The United States Supreme Court held in Hayward v. Eliot National Bank, 96 U.S. 611; 24 L. Ed. 855:

"The question of acquiescence or delay may often be controlled by the nature of the property which is the subject of litigation. 'A delay which might have been of no consequence in an ordinary case, may be amply sufficient to bar relief when the property is of a speculative character, or is subject to contingencies, or where the rights and liabilities of others have been in the mean time varied.' Kerr, Mistake and Fraud, Bump's ed. 302, 306; Twin Lick Oil Co. v. Marbury, 91 U.S. 587; 23 L. Ed. 328."

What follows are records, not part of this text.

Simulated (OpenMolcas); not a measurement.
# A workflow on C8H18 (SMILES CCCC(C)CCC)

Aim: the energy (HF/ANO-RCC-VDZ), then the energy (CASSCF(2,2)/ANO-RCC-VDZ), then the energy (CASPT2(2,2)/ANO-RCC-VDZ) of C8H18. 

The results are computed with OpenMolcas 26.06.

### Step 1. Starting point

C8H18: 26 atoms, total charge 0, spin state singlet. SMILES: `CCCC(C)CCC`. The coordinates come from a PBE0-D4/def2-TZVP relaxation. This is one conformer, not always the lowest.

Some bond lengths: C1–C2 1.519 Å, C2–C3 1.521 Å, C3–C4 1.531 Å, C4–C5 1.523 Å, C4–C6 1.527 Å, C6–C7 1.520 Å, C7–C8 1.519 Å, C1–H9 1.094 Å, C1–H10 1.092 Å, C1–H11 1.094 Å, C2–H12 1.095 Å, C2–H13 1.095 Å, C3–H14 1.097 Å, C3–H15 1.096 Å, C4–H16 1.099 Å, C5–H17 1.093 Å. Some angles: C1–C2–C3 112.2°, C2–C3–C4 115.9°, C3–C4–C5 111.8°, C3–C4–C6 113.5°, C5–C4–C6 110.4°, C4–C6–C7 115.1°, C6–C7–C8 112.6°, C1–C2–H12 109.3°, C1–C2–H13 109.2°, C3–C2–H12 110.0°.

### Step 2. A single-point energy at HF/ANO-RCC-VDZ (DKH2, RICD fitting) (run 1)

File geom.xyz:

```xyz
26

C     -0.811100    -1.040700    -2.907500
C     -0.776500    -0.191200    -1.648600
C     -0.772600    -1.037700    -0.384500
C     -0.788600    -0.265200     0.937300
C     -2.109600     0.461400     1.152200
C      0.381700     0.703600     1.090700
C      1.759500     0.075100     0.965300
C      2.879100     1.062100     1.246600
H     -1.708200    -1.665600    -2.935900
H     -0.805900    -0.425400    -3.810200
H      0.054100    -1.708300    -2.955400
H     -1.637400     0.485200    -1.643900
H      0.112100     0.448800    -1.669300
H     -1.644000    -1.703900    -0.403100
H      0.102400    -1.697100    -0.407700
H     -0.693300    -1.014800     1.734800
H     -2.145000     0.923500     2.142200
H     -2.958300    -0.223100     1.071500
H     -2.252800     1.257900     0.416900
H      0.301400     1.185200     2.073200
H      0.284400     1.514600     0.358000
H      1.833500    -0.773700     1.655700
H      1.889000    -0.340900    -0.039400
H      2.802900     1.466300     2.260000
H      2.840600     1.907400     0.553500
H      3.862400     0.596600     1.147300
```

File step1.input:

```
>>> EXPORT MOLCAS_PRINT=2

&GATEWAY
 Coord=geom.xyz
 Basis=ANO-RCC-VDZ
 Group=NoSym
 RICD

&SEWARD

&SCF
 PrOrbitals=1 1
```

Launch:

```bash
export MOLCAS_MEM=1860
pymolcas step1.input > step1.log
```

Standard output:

The property involved in this litigation comprised the assets of an insolvent banking institution, and the circumstances, as outlined above, were such as to call for prompt action by the plaintiff. The property was "subject to contingencies" and the "rights and liabilities" of others have been in the mean time varied." See, also, Joseph v. Davenport (Iowa), 89 N.W. Rep. 1081, and Howard v. West Jersey and Seashore Railroad Co., 102 N.J. Eq. 517.

We conclude that, under the facts and circumstances of this case, the appellant was estopped to maintain this action.

We have carefully examined the other points raised by appellant, but do not deem it necessary to deal with them.

The judgment is affirmed, with costs.